Central Bank Issues “Dear Chair” Letter on the Supervision of Costs and Fees Applicable to UCITS and AIFs
As part of a European Securities and Markets Authority’s (“ESMA”) Common Supervisory Action (the “CSA”) on the supervision of costs and fees of UCITS, the Central Bank of Ireland (the “Central Bank”) in 2021, conducted a review of the costs and fees charged to UCITS.
On 24 March 2023, the Central Bank issued a “Dear Chair” letter to fund management companies that sets out the main findings of the inspection, the Central Bank’s supervisory expectations in this area and identifies the key actions to be taken. A copy of the letter entitled “2021 Common Supervisory Action on the supervision of Costs and Fees of UCITS” can be viewed on the Central Bank’s website here.
While the scope of the CSA did not include a review of AIFMs, the Central Bank expects that the findings and actions of the review are also considered by AIFMs with respect to cost and fees charged to AIFs.
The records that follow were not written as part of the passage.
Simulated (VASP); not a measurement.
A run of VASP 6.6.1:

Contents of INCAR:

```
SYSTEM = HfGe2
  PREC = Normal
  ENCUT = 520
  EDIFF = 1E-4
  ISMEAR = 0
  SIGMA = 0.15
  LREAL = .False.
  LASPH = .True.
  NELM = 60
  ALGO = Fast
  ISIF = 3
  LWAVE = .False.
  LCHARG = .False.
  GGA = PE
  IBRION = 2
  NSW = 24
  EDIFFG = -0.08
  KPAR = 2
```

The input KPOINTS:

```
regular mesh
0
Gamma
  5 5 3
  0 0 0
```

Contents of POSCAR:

Key Findings and Supervisory Expectations
While the CSA did not identify material undue costs being charged to UCITS, a number of deficiencies were identified in setting the cost and fee structure for investment funds. The following is a summary of the key findings and supervisory expectations of the Central Bank:
Deficiency
| Central Bank Expectation | |
---|---|---|
Policies and Procedures
| Lack of detailed and documented policies and procedures
Insufficient pricing governance structure | Structured, formalised pricing policies and procedures with clear oversight and approval from senior management that allows for the transparent identification and quantification of all costs charged to the fund |
Review of costs and Fees
| Failure to regularly review costs and fees | All costs, both new and existing, to be reviewed annually taking into account: (1) investment objective and strategy, (2) target and actual level of performance achieved, and (3) role and responsibilities of service providers
Periodic reviews should also be performed to ensure that the fund continues to offer investors a return commensurate with the risk profile of the fund Review should evidence that throughout the life of the fund, the costs and fees are calculated in a fair and equitable manner, serving the best interests of investors The viability and competitiveness of the fund should be considered in terms of the fund being capable of providing a positive return to investors. The board should further consider if the fund remains a suitable investment for investors |
Design and oversight of fee structure
| Over-reliance on delegate investment managers to determine pricing structure with limited engagement in the process by management companies
Variations in the frequency and detail of board reporting on costs and fees | Clear policies and procedures for the design, oversight and regular review of cost and fee structures to ensure they are operating effectively and in the best interests of investors |
Efficient Portfolio Management
| Retention of revenue from securities lending[1]
Lack of formal and sufficiently detailed policies and procedures in place covering EPM activities Lack of review of fees applicable to securities lending | All fee arrangements with respect to securities lending programmes to be compliant with ESMA’s expectations and clearly disclosed in the policies and procedures of the management company
EPM disclosures within fund documentation should clearly describe the EPM strategy, the risks involved and the fee structure Fee arrangements relating to EPM activities should be reviewed as part of the annual costs and fees review |
Fixed Operating Expense (“FOE”) Models | Retention of disproportionate excess income under a FOE model | Where a FOE is being used, investors to be fully aware of all expenses
FOE model to be calibrated so that any differential is minimised and that undue costs are not charged to investors FOE models to be reviewed as part of the annual costs and fees review |
Non-discretionary Investment Advisor Charge | Fees paid to non-discretionary investment advisors higher than the delegated investment manager raising concerns that the investment advisor is acting with more influence and control than is appropriate | Fees paid to non-discretionary advisors to be appropriate for the services provided |
Action Required
The Central Bank has advised that costs and fees should be calculated, on an ongoing basis, in a fair and equitable manner and serving the best interests of investors. The oversight and calibration of costs and fees should be made a priority for UCITS. As highlighted above, the Central Bank expects all firms managing both UCITS and AIFs to conduct a gap analysis of its findings and expectations and, where appropriate, put a plan in place by the end of Q3 2023 to address any gaps identified. The content of the letter should be discussed and considered by the board and appropriate action should be taken without delay.
[1] ‘ESMA’s guidelines on ETFs and other UCITS’ states that “all the revenue streams arising from efficient portfolio management techniques, net of direct and indirect operational costs, should be returned to the UCITS”.